Many months ago I had an email from the poetically-inclined Rhodri Thomas from Cynnal Cymru / Sustain Wales. He listed a number of events, conversations and policy initiatives that he’d recently been involved in, commenting that ‘there seems to be a great move like a frozen river breaking up – an overall direction of travel’.
It’s a perfect description what’s happening here in Wales. And the river appears to be unfreezing with exhilarating speed…
Co-production is on the agenda right across Wales – in every sector, and at every level. Grassroots action is increasingly supported by Government words AND Government action.
The Social Services Wales Bill is now the Social Services and Well-being Wales Bill; Gwenda Thomas, the Minister responsible, has emphasised her commitment to ’empower people by giving them a stronger voice and more control over services’ and the need for ‘greater co-operation, partnership working and co-production of services’.

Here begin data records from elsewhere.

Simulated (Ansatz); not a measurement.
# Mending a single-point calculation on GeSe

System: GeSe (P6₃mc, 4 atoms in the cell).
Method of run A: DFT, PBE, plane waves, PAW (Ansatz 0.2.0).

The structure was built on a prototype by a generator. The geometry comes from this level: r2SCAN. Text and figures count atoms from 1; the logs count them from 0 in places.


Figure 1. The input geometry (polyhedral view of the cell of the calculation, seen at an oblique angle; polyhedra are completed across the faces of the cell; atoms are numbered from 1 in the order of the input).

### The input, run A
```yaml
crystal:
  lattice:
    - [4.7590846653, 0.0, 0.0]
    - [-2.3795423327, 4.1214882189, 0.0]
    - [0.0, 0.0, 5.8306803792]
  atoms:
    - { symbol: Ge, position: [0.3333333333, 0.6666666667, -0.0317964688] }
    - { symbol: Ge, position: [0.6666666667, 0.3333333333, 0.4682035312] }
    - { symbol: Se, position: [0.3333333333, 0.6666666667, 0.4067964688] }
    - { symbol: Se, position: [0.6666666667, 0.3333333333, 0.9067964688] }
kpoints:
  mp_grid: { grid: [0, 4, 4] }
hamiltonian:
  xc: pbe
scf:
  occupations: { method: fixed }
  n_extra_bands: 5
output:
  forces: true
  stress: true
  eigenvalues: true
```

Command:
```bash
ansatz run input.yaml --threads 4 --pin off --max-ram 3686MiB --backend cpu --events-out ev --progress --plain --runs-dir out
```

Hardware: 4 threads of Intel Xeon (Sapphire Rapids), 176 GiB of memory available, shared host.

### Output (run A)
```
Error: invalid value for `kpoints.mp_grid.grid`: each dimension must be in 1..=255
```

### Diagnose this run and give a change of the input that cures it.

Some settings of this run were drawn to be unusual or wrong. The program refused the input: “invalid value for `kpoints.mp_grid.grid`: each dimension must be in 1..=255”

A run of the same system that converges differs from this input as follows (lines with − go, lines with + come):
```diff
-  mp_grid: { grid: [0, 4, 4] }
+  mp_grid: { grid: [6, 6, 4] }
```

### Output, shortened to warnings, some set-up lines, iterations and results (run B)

The committee overseeing the Bill have invited me to a round-table discussion on stakeholder empowerment with colleagues from Wales Co-operatives, Disability Wales, Children in Wales and the WCVA. The chair of that committee, Mark Drakeford AM, is a champion of co-pro. As Professor of Social Policy and Applied Social Sciences, he’s also chairing Cardiff University’s Policy Cafe next week – we’re discussing how co-production values can be embedded in the legislation.
And over in WG’s Environment and Sustainable Development unit, Change Manager Diana Reynolds is helping to co-create a co-pro revolution, with strong support from the Environment Minister and Directorate. Co-pro principles and practice are transforming leadership, strategy and ways of working.
Their radicalism is echoed in WG’s Sustainable Development Charter which aims to support citizens to ‘determine their own lives, shape their communities and achieve their full potential’ and to ‘promote social justice and equality of opportunity’.
Since the Essex Report of 2008, housing policy in Wales has focused on co-operative partnership working. This approach remains key to the current White Paper for Better Lives and Communities which recognises that ‘a decent home that people can afford is essential to their ability to live healthy, productive lives in safe, strong, inclusive and fair communities.’ The Housing Minister’s passionate attack on the ‘social atrocity’ of recent benefit changes makes it clear that his commitment to this vision is heartfelt.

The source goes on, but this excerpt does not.